Set of sequences which converge to zero is a closed subspace of $l^\infty$

Question

Prove that:

$$c_0 = \{\{a_n\}_1^\infty:lim_{n\to\infty}a_n = 0\}$$

Is a closed subspace of $l^\infty$.

Answer 1

Hint:

Let $(u_n)$ be a sequence of elements of $c_0$ such that $u_n \to u$ in $\ell^{\infty}$.

Let $\varepsilon > 0$, then : $$\exists N \in \mathbb N, n \geq N \Rightarrow \|u_n-u\|_{\infty} < \varepsilon $$

In particular : $ \|u_N-u\|_{\infty} < \varepsilon/2 $

Since $u_N \in c_0$ we have:

$$\exists N_1 \in \Bbb N, \forall p \geq N_1 \quad|u_{N,p}| < \varepsilon / 2 $$

Let $N_2=\max(N,N_1)$, then

$$\forall p \geq N_2, |u_p| \leq |u_p-u_{N,p}| + |u_{N,p}| < \varepsilon /2 + \varepsilon /2 = \varepsilon $$

That shows that for all sequence $(u_n)$ of elements of $c_0$ if $u_n \to u \in \ell^{\infty}$ then $u \in c_0$. that means : $c_0$ is colsed set of $\ell^{\infty}$

Answer 2

Note that the space $c_0 \subset c \subset \ell_{\infty}$ is a, not dense, hyperplane (kernel) of the operator $T \colon c \to \mathbb{R}$ $$T(x) = \lim\limits_{n \to \infty} x_n$$

Answer 3

You can show that its complement is open.

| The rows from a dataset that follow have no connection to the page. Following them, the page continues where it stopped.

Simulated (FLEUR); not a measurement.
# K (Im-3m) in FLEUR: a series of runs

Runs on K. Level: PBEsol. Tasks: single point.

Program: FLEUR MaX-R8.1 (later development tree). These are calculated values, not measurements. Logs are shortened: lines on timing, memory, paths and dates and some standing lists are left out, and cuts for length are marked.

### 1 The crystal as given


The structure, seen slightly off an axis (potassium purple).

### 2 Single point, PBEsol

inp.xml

Let $X = (c_o)^c = \{\{a_n\}_1^\infty: \{a_n\}_1^\infty \ \text{does not converge to 0}\}$.

That means that if $x \in X$ then there exists $\epsilon > 0$ such that for all $N \in \mathbb{N}$ there exists $n > N$ such that $|x_n - 0| = |x_n| > \epsilon$.

Now we'll find an $\epsilon$-neighborhood about x contained entirely within $X$. This will show that $X$ is open and that therefore $c_0$ is closed.

Let's take $B = \{y \in \ell^\infty : \|y - x\|_\infty = \sup_{i \in \mathbb{N}} |x_i - y_i|< \epsilon/2 \}$.

We know that for every $N \in \mathbb{N}$ there is some $n > N$ with $|x_n| > \epsilon$.

For any such $n$ we have

$|x_n| = |x_n - y_n + y_n| \leq |x_n - y_n| + |y_n|$, or

$|x_n| - |x_n - y_n| \leq |y_n|$. But the left hand side is at least $\epsilon - \epsilon/2 = \epsilon/2$, so $y$ can not converge to $0$.